Holiday-Presents Daily Product Safety Update -Edition number 7
Today: How do I know if a toy is safe?
Traditionally, the end of the year is a time of conviviality and togetherness. Giving presents is an undeniable part of this. But what should you pay attention to when it comes to the safety of these presents? There are still products available that are (partly) unsafe. Fortunately, this is just a fragment of the total offer.
We are here to keep you up to date on the latest developments in product safety. On the one hand, we pay attention to products that are being withdrawn from the market because of included hazardous parts. On the other hand, we provide information on details you should look out for when purchasing products that are still available.
Every day the latest news, alerts and mentionable facts.
Keep yourself informed with our Holiday-Presents Daily to make sure that the present you give is a present that's safe. Once every weekday we will provide a newsletter including the latest news on product safety and recalls, important alerts and mentionable facts that relate to the safety of products. Millions of products have been recalled this year. Here's a video from the US Consumer Reports on how to protect yourself and your family. Hopefully our newsletter will add to your and your children's safety.
How do I know if a toy is safe?
In our Holiday-Presents Daily, we also provide general information you should be aware of when buying (children's) gifts. There are several things to look for when shopping for toys that will tell you whether they have been safety checked or not. These include:
- Serial number This will identify the specific toy's make and model, what batch it came from and when it was made. Serial numbers make products easier to find and to recall them if they go wrong.
- CE or UKCA mark A CE mark (from the French for European conformity) shows that the product complies with the EU's Toy Safety Directive. Products made after 1 January 2021 will have a UKCA (UK conformity assessed) mark instead. But as EU and UK laws on toy safety have stayed the same after Brexit, both marks show that the necessary safety standards have been met.
- UK or EU address The toy's packaging or documents that come with it must have an address for the supplier in the UK or the EU. This is so that enforcement agencies can contact the supplier if something goes wrong and the product needs to be recalled.
- Most toys pose risks to children if used without supervision.
- Any product with small parts carries a risk of choking for very small children and will have a warning on it saying it is not appropriate for under-threes.
- Specific products should also have particular warnings on them.
- Toys such as slides and climbing frames should have one saying 'for domestic use only' and specify whether the product should be used indoors or outdoors.
- Food products that have a toy included should state 'toy inside, adult supervision recommended'.
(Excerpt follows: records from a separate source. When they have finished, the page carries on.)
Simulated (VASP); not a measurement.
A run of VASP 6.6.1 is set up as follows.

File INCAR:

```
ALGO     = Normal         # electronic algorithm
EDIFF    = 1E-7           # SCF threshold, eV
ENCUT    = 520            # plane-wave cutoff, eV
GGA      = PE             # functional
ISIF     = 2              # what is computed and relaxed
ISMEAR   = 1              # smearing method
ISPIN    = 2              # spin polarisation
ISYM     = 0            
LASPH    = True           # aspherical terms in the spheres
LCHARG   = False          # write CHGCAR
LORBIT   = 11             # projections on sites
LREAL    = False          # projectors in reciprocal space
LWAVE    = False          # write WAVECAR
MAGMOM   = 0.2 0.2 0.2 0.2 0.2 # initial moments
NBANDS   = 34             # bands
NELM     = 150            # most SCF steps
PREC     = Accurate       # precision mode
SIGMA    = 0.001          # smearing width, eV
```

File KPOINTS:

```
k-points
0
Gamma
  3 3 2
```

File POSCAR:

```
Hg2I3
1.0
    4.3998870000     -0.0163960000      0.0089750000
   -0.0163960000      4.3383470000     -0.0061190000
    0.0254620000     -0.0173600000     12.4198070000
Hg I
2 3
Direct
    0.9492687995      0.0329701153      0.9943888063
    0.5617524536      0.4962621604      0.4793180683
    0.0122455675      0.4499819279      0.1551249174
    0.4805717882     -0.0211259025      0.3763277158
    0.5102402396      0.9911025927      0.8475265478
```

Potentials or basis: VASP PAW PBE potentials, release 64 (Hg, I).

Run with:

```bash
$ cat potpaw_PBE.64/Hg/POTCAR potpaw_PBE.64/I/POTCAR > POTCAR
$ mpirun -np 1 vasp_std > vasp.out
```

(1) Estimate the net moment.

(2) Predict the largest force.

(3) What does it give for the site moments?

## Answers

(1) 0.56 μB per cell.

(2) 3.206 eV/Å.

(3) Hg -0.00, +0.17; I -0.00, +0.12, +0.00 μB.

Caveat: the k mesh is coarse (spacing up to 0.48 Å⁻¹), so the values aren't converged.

- Toys that are used in water should have a warning saying 'only to be used in water which the child is within its depth and supervision'.
Lion Mark (in the UK)
The Lion Mark will appear on any product that conforms to the British Toy and Hobby Association's code of practice, which also shows that it complies with UK standards. Not all manufacturers will be signed up to the BTHA, but if you want to be sure a product is properly regulated, choosing one that is gives you the best guarantee.
These is just an example of product safety information about toys and their hazards that you need to be aware of. With our Holiday-Presents Daily we will continue to follow the news on Product Safety and we will continue to keep you informed.